Keep timeouts in mind
If an automated tool (such as your CI pipeline) will be running your database migrations, you need to be well aware of what kind of timeouts you’ll be dealing with. This is particularly important if your staging environment isn’t similar in size to your production environment.
A good way to estimate this is to see how long something takes in your staging environment, and then compare table row counts to your production environment. Multiply by the ratio between the two. That will tell your possible best case scenario. Also be aware that your production environment may be under load for various reasons when you run your migration, so its performance may be worse than staging. Alternatively, it may be on a more powerful server and may be better.
Make sure you know how your database locks rows during updates. You may need to change some operations, especially if you are doing this in a running production environment, just to keep your migration script from being chosen as a deadlock victim. Try to do the work inside the database instead of inside your ORM. It’s usually faster.
Watch out for after hours processes
If your migration is particularly intensive, your team may opt to schedule it to run after hours or during a period of low activity. While this limits the amount of stuff that can go wrong, it doesn’t adequately protect you from everything that can go wrong. Be especially careful of time periods where large, time-critical bulk processing (such as payment processing) is going on. Try to make sure that your migrations aren’t scheduled during this period.

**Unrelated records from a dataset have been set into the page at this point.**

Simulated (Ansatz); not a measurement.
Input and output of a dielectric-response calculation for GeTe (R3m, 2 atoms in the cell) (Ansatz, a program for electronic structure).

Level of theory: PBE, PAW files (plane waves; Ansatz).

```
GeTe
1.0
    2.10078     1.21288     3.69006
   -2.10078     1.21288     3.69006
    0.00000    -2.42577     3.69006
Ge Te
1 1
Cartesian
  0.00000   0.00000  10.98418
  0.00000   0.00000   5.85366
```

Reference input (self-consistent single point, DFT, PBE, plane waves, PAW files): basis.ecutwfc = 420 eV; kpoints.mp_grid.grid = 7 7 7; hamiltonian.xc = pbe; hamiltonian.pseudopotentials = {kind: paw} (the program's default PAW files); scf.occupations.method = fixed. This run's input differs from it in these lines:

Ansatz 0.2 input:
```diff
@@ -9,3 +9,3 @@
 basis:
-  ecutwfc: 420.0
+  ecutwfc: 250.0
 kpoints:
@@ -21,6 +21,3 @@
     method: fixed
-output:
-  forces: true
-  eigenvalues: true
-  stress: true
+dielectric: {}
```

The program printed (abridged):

Also be aware of backups. Depending on how backups are conducted in your organization, they can result in the database not being available or being under extreme load that causes timeouts. Try to avoid doing large migrations around the first or fifteenth of the month, around the end of a quarter, or just before the end of the company’s fiscal year. You don’t want to break something for some executive who is trying to do financial reporting.
Look for data loss when changing columns
Your database migration framework may put a lot of layers of abstraction between you and the database. Be very certain that you understand what it is doing when it changes columns in a table. Some frameworks (and underlying platforms) are bad about dropping columns before changing their datatype, leading to data loss.
If you find that your migration framework does drop columns in this case, it’s best to add a new column of the old type, copy your existing data into it, then do your change, then move the data back in. It may be wise to keep the old version of the data around for a while, for a variety of reasons, rather than just deleting it. You might also find that when you do this, that you need to disable triggers (that may delete/update records), indexes (that may want to rebuild) and constraints (that may fail as you change data) and then restore them afterward.
Watch out for index rebuilds
If, in addition to changing database schema during a migration, you are also updating large amounts of data, index-related issues may cause you a lot of issues. Simply changing millions of rows in a heavily indexed table can take a tremendous amount of server resources. Remember that unless you are operating during an outage window (maybe even then), that you (or the migration process) are probably not the only users of the server. Depending on who the other users are, it may be really important to avoid causing too many performance issues.
This also means that you need to be careful about how you drop and create indexes during a migration. For instance, if you are simply adding a field to an index, you might be better off creating a brand new index with the old fields and the new one, instead of dropping and creating the existing one. Then you can delete the old one later. You may also want to run a command to rebuild index statistics on the relevant tables if you’ve done something that might impact one of them.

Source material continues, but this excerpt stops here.